Certainly, there will be ATSC 3.0 dongles with an F-connector on one end and an HDMI connector on the other end that will allow those older flat screens to continue to receive basic OTA TV. In that respect, converting grandma from an OTA TV to ATSC 3.0 is fairly inexpensive and easy. On the other hand, it may be clumsy at first with maybe yet another remote control to deal with. This is nothing compared to 2009 when we replaced glass CRTs, gave out $20 converter coupons and encouraged millions to migrate to MVPDs basic service to avoid the effort and investment that DTV required. In this case, the digital transition is history, we have flat screens and devices… and all that is missing is a means to connect broadcast TV to them.

Devices that can only receive ATSC 3.0 without any backchannel will exist in the same way that you can still get a cellphone that is just a cellphone, without any data or display. For most people, ATSC 3.0 involves replacing that gateway router and watching as new devices almost mysteriously incorporate ATSC 3.0 features.

While ATSC 3.0 is the natural progression of improved technology, it also makes a fundamental change to the traditional business model. For more than a half century manufacturers made TVs, consumers bought them, and broadcasters created content that viewers liked to watch, which led advertisers to buy access to that audience. Let’s walk through what the stakeholders get from ATSC 3.0 and what they have to give up or invest to get there, and why ATSC 3.0 is a win-win for the regulators.

· First, the poorest, most feeble, and those least interested in paying among us should have access to broadcast TV. All but the poorest among us can expect to be able to watch “free” TV.

· Second; emergency warnings and life and property saving information is to be distributed on that platform.

· And thirdly, to the degree that education is a goal of our society and TV is the most economical and wide-reaching platform for learning, we expect that TV will support some level of arts and education.

From the viewpoint of the least interested in TV among us, ATSC 3.0 poses a small price and likely will allow some ATSC 1.0 “lighthouse” stations to operate for some time. ATSC 3.0 also represents a step forward in public safety and warning communications, but most of all, ATSC 3.0’s improved (OFDM) transmission capability provides a bigger reach than ATSC 1.0, which increases the population free-to-air TV can reach; and that is a good thing from the FCC’s point of view.

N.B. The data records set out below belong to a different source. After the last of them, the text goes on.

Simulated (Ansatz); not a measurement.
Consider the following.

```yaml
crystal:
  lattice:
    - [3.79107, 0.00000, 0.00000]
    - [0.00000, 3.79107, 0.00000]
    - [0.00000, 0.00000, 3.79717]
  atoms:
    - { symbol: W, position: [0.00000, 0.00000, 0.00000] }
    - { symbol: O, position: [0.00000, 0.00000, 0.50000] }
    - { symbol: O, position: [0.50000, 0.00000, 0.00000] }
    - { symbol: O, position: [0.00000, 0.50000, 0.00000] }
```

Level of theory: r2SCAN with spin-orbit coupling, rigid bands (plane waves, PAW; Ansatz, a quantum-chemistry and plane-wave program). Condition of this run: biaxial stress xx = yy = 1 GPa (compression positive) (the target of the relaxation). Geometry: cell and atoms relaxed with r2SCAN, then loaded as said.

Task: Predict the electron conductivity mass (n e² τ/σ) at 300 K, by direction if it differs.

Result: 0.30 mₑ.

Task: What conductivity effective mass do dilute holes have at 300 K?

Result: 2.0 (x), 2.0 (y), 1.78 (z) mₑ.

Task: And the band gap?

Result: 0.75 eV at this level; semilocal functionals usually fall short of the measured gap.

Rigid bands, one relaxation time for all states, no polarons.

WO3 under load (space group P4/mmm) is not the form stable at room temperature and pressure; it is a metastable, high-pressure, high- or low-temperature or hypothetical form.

Regulators are not being asked for anything—in particular, spectrum—for the transition. The FCC will have to first approve the transmission of ATSC 3.0 before anything can happen, but there is little chance that the FCC will object. There is more of a chance that they will move to expedite the transition to ATSC 3.0 as a way to ease the impact of the present-day spectrum reallocation process and the conversion of some UHF TV channels to wireless use.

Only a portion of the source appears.